This study addresses the high costs of traditional large-scale randomized controlled trials (RCTs) in high-stakes domains such as drug development, which often deter investment in high-uncertainty, high-social-value “moonshot” projects. The authors propose a novel statistical protocol that integrates sequential RCTs with partial cost subsidies from regulators. For the first time, they jointly model this interaction as a belief Markov decision process and efficiently compute the optimal policy using dynamic programming and divide-and-conquer algorithms. Theoretical analysis reveals that social welfare is a piecewise-linear convex function of the subsidy level, enabling precise identification of the socially optimal subsidy. Simulations based on publicly available antibiotic development data demonstrate that the proposed protocol improves social welfare by over 35% compared to conventional non-sequential approaches.

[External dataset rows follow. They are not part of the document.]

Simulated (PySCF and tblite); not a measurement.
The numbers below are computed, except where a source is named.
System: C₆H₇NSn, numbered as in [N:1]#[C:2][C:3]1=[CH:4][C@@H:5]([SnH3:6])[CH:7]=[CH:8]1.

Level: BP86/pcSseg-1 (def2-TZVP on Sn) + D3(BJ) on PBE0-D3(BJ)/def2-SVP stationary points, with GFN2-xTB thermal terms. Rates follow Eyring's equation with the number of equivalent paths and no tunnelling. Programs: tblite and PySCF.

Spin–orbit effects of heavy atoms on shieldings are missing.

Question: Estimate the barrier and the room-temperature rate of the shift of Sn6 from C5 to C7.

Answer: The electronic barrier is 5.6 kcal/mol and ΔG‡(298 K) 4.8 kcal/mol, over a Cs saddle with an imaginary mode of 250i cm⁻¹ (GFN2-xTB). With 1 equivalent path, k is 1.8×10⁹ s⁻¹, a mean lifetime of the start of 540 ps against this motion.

Regulatory approval of products in high-stakes domains such as drug development requires statistical evidence of safety and efficacy through large-scale randomized controlled trials. However, the high financial cost of these trials may deter developers who lack absolute certainty in their product's efficacy, ultimately stifling the development of `moonshot' products that could offer high social utility. To address this inefficiency, in this paper, we introduce a statistical protocol for experimentation where the product developer (the agent) conducts a randomized controlled trial sequentially and the regulator (the principal) partially subsidizes its cost. By modeling the protocol using a belief Markov decision process, we show that the agent's optimal strategy can be found efficiently using dynamic programming. Further, we show that the social utility is a piecewise linear and convex function over the subsidy level the principal selects, and thus the socially optimal subsidy can also be found efficiently using divide-and-conquer. Simulation experiments using publicly available data on antibiotic development and approval demonstrate that our statistical protocol can be used to increase social utility by more than $35$$\%$ relative to standard, non-sequential protocols.